The idea of a state bank took a little longer to take hold in England - and even then it was seen only as a temporary arrangement. Continual defaults by sovereigns had badly tarnished the reputation of official repositories such as the Royal Mint at the Tower of London, which was seized by Charles I during the Civil War (1642-46). Matters weren’t helped when Charles II failed to pay his debts in the 1670s, ruining many of the larger goldsmiths who had lent him money. By now, with the government in almost permanent debt and fresh wars to fight with France, money was a major stumbling block. This deficit was partially managed by selling confiscated land and defaulting on debts already undertaken, but this did little to boost public confidence. Eventually, with Parliament’s approval, the monarch had to approach the City of London - with its rich merchants and businessmen - for help.
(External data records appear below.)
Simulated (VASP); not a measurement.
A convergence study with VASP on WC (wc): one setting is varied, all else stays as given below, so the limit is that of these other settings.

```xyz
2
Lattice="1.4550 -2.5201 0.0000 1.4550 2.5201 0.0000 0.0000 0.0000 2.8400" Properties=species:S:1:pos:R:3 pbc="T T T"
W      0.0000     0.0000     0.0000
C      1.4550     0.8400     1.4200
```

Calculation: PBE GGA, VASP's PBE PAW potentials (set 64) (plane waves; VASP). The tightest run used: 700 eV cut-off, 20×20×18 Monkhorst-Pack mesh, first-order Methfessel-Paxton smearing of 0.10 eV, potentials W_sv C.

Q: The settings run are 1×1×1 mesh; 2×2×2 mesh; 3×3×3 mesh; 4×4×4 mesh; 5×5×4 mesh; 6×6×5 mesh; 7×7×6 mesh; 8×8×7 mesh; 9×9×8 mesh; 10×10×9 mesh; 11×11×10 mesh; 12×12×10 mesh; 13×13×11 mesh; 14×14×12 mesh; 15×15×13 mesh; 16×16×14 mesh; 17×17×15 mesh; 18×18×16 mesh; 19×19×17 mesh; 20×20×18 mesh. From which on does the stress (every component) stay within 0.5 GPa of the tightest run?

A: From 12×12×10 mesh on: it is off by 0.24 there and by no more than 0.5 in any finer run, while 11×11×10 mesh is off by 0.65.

The result was a central bank in England, in 1694. In return for lending the government pound;1.2m at 8 per cent (the entire loan was raised in 12 days), subscribers were allowed to form a corporation, the Governor and Company of the Bank of England. This had joint-stock status - that is, it was owned by its shareholders. But the Bank of England wasn’t just established to service outstanding government loans (or the National Debt, as it became known): it also traded foreign exchange and bullion, issued payment to the government’s creditors, opened accounts for private customers and issued banker’s notes.

Scotland acquired its own national bank in 1695, with the formation of the Bank of Scotland in Edinburgh. Its shareholders were all naturalised Scots, but it differed from other banks in that government loans were forbidden and its primary focus was on the private customer.

Banking revolution England’s growth in private banking came from two distinct traditions.

Goldsmiths had allowed people to leave precious items and money in their strong rooms for safekeeping and were paid interest to do so. These deposits formed the capital that was then lent, with interest, to borrowers. After the seizure of the Mint by Charles I in 1640, goldsmiths became an even more popular repository for surplus cash and developed the “running cash account” (depositors could ask for partial sums of their savings when they needed it). Goldsmiths then issued written notes, promising to pay back the amount left in the individual’s account. These notes became a substitute for money and the forerunner of the present day banknote.

There was an alternative tradition, that of the scrivener, who from the 16th century supplied a range of legal services, such as mortgage broking and conveyancing. Like the goldsmiths, they also issued “promise to pay” notes.

As few people could read or write, goldsmiths, in common with other businesses of the time, used shop signs to identify themselves. Many of these signs were later adopted by the private banks when they moved premises and can still be seen in Lombard Street today: among them the black horse, later adopted by Lloyds Bank, and the spreadeagle, taken up by Barclays Bank.

For many goldsmiths and scriveners, banking became their primary activity.

The oldest London banks are their descendents: Hoare’s Bank (founded in Cheapside, 1673) and Coutts (1692) started life as goldsmiths’ concerns.

People living in the provinces were now dependent on London banks for most of their financial needs but by the mid 18th century, the growth of “country banks” heralded the arrival of local banking. Family banks such as the Quaker-run Gurneys of Norwich (founded in 1775, now part of Barclays Bank) were developed by brewers and tradesmen who knew a growth industry when they saw one. In 1765, Sampson Lloyd II, an ironmaster, and John Taylor, a button manufacturer, opened a banking firm in Birmingham that became Lloyds Bank. However, these country banks were still dependent on their London counterparts: many just received deposits and sent their bills to the London banks, who acted as their agents.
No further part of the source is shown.